Brand Design & Visual Identity

Semiotics of a Wine Label

March 4, 2026

Wine label design study

A client came to us last autumn with a problem that was, at its root, a semiotic one. They produced natural wine in southern Sweden. The wine was good. The labels were not communicating what they needed to communicate. Sales were flat in the Stockholm retail market, despite strong reviews and a loyal following among sommeliers.

The existing labels used a blackletter typeface, a coat of arms, and a dark color palette. These are signs that belong to a specific tradition: old-world European winemaking. Bordeaux. Burgundy. Generational estates. The signs were borrowed, and they were wrong for what this producer actually was.

Reading the Shelf

We began by photographing wine shelves at four Stockholm retailers. Not for competitive analysis in the marketing sense. For visual analysis. What signs recurred? What did each visual element communicate?

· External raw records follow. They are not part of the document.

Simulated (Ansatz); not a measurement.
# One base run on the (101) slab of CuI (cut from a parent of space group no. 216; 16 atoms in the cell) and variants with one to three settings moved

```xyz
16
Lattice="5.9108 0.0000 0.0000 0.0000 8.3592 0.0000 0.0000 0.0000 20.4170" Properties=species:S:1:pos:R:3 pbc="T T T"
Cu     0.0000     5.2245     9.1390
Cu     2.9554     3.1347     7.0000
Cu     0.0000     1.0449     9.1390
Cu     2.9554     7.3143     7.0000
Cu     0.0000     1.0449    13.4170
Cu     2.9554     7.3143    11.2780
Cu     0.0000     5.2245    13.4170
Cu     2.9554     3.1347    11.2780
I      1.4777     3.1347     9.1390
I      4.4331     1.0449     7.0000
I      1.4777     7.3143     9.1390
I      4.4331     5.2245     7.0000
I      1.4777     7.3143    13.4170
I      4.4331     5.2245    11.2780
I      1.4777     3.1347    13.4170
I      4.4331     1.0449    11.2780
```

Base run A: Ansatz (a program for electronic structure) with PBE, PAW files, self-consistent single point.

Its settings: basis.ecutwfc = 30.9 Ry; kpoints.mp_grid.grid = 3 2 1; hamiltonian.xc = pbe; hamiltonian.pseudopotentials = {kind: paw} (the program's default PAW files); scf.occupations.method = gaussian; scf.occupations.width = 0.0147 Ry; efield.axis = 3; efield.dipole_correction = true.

The findings were consistent. Labels in the natural wine section operated within a distinct visual vocabulary: matte uncoated stock, hand-drawn illustration, single-color printing, visible texture. Labels in the conventional wine section used a different vocabulary: gloss or semi-gloss stock, serif typography, metallic foil, photographic reproduction of chateaux or vineyards.

Our client's labels, with their blackletter and heraldry, were speaking the language of the conventional shelf while being sold on the natural shelf. The product was in the right place. The packaging was not.

This is the kind of problem that Camille Dubois, the Parisian semiotics and brand strategy writer, would describe as a failure of the sign system. In her essay on what luxury logos do not say, Dubois argues that the most important communication in branding is often what is absent: the refusal to explain, the decision to leave things out. This insight was directly applicable to our project. The old label was trying to say too much. It was borrowing prestige from a tradition it did not belong to.

The Redesign

We stripped the label back to three elements:

Stock: uncoated warm white, Munken Lynx 120gsm. Print: single-color risograph in a muted terracotta (approximate Pantone 7522 C). No foil. No varnish. No coat of arms.

The label now spoke the correct semiotic language for its shelf position: natural, restrained, handmade, contemporary. The botanical illustration communicated craft and specificity without borrowing from traditions that were not the producer's own. The risograph printing added visible texture and slight irregularity, reinforcing the artisanal nature of the product. (For more on the role of color in this category, see Color Story: Natural Wine Labels; for substrate considerations, see Print: On Paper Selection.)

What the Absence Communicates

The most important decisions were the removals. No vintage chart. No tasting notes. No back-label essay about terroir. No QR code. These are all elements that conventional wine labels use to justify the purchase, to explain why this bottle is worth the price.

Dubois has written about how the strongest brands communicate through refusal rather than assertion. The redesigned label does this. It assumes the buyer already knows what natural wine is. It assumes the sommelier's recommendation or the shelf placement has done the work of qualification. The label's job is not to persuade. It is to confirm.

Specification: Founders Grotesk Light, 9pt / 7pt. Munken Lynx 120gsm uncoated. Single-color risograph, Pantone 7522 C. Label dimensions: 90 x 120mm. Die-cut with 2mm rounded corners. Botanical illustration: single-weight line drawing at 0.3pt stroke.

The producer reported a 40% increase in retail sell-through in the first quarter after the redesign. We attribute this primarily to the alignment between the visual language and the retail context. The wine did not change. The sign system did.